Social Panic! What do I do?

I'm having a bit of a dilemma. One of my best friends has invited me round to her place for dinner tomorrow night as it would give us a chance to exchange presents in time before Christmas. But she’s also invited other people round, some I know but there's a couple I don’t know and it's kinda caught me off guard a little bit. 

You see, the last couple of years, We've normally just had a wee quiet night in with dinner and watching Xmas film. But it's totally different like with new people and it's gonna be like a small party or something which is setting off my social anxiety a little bit.

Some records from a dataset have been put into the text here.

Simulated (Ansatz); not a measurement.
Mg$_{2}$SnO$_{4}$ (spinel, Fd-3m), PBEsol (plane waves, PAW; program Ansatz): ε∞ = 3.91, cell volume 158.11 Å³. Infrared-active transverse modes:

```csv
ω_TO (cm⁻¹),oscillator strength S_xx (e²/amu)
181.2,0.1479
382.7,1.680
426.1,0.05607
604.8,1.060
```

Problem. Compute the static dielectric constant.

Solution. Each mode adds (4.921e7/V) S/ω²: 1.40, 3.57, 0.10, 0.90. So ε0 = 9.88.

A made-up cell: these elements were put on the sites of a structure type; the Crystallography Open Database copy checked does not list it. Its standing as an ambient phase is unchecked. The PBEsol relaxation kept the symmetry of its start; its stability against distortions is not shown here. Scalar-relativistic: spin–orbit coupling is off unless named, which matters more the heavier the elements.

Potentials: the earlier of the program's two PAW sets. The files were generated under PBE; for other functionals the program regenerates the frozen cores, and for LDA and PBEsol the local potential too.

Because of that it's now me not that enthusiastic about going... and I feel absolutely horrible and guilty for feeling like that. But I still like I have to go as it may be the only opportunity/chance I have to exchange gifts in time for Christmas. I've been saying to myself that I'll go for dinner, exchange presents then see if I can last until maybe 9:00pm or 10:00pm (as I'm due to be there for 7:00pm) 

But I'm worried of how that'll look, am I a terrible friend for only wanting to try and leave early? Is it terrible that I'm excited about going? 

  • I really like Iain's response (will keep this for myself, too). I've never thought about it that way before. 

    In addition to this, you could say to your friend you have to be back before 'X' time, this gives you an escape plan. It's not perfect as the guilt is still there, but perhaps leaning into Iain's way of thinking could be the better long term solution. 

  • it's gonna be like a small party or something which is setting off my social anxiety a little bit.

    What I like to do is get curious - I wonder what they will be like, what can I ask them about, what things will I learn etc.

    By spinning it to a more positive take then it becomes something I look forward to and arrive in a better frame of mind to interact.

    Having time to do a little research on questions etc takes my mind off worrying about it in advance and because I have some material to work with when I'm there then I don't fear being unprepared.

    In the end it is a win-win. You enjoy yourself because you are already in a good head space, you learn stuff, meet new people and prove you can overcome your anxieties.

    It is just my way - it may not work for you.